Apple’s new mobile operating system doesn’t vary much on the surface, but new tricks like widgets and app organisation can transform a phone.

iOS 14: 14 Tips for Apple’s New iPhone Operating System

iPhone owners fall into two parties.

There are the Keep Everything the Samers. You believe the iPhone shall not, and should not, change — not with software updates and certainly not with home-button removals.

Then there are the Bring on the Changers. You fear nothing, not even the disappearance of a headphone jack.

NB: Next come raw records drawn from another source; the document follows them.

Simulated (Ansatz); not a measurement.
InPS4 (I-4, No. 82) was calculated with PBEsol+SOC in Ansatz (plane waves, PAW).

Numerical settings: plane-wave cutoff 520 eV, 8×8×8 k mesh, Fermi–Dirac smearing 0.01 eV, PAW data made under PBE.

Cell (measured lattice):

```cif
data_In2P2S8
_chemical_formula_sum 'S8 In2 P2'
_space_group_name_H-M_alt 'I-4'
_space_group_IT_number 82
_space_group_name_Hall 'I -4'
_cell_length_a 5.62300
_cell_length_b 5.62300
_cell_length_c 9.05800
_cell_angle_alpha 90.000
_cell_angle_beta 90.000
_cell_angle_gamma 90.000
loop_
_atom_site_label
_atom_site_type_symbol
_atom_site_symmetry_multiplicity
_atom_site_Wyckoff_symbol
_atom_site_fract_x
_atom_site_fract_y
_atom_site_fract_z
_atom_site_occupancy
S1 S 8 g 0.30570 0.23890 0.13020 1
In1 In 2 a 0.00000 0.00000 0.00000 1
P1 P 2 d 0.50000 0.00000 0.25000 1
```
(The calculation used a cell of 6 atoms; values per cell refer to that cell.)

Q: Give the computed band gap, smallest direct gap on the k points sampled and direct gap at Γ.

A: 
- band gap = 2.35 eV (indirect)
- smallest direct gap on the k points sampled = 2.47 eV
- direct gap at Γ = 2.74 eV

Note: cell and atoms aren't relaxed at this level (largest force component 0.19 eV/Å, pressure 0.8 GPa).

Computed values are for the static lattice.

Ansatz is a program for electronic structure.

There is no right or wrong, but Apple’s latest iPhone operating system, iOS 14 — released on Wednesday for the iPhone 6s and later, and even that old iPhone SE — is a win no matter your registered party (Insert cringe-worthy 2020 joke here). In its 13-year history, there has never been a bigger design change to the iPhone’s main home screen. And yet if you want everything to stay the same, it will. No action necessary.

Taking cues from Google’s Android, iOS 14 allows you to customise your home screen with widgets, the digital doodads that update with live information about the weather, news, you name it. You can also completely rethink how you organise your folders and apps. The result? A more personalised and organised smartphone.

Since Apple didn’t announce new phones during its event on Tuesday, as it normally does in mid-September, this should hold you over. Apple is expected to roll out iPhones next month with 5G and other features. Who knows? The free software might even save you a hardware upgrade.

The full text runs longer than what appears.